Investors gave a cautious welcome to the news that North Sea oil play Trap Oil (TRAP:AIM) had agreed a farm-in deal into the Trent East Area – the shares ticking up 1.8% to 13.88p.
The update reflects a likely ramp up in drilling activity for the £32 million cap which has been hampered by a lack of available rigs since listing on AIM in March 2011. The resulting delays have seen the shares fall in value by more than two thirds on the 43p issue price.
The Trent East Area, in which Trap is taking a 33.33% stake, contains the existing Trent East discovery. The company, which plans to take the lead on the development of the asset subject to Department of Energy & Climate Change approval, estimates this could contain 60 billion cubic feet of natural gas. Under the terms of the farm-in it is committed to secure a drilling rig to appraise the find within six months.

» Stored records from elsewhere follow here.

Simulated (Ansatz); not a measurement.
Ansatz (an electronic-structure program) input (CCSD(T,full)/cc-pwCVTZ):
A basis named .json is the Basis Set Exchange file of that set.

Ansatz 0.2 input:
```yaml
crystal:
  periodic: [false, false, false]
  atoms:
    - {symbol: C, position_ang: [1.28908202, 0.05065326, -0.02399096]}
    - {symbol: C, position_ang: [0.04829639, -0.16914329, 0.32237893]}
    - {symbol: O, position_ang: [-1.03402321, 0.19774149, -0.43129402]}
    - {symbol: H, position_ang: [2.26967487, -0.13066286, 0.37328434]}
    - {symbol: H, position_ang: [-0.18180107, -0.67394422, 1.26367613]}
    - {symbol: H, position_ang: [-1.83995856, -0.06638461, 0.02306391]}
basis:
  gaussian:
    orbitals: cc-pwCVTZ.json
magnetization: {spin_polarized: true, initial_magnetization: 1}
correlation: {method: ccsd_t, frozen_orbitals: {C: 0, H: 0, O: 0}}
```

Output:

The group can fund any drilling through the $20 million lending facility agreed with GE Energy Financial Services at the end of January (30 Jan). At the time broker N+1 Singer described this facility as 'a sensible step for Trap with stable cashflow now being received.'
Trap also announced operations on the Scotney exploration well would begin in the short-term, after bad weather held things up, and drilling on the Magnolia prospect is expected to commence before the end of this month. More disappointing was the news that the Crazy Horse exploration target is now unlikely to be drilled until next year.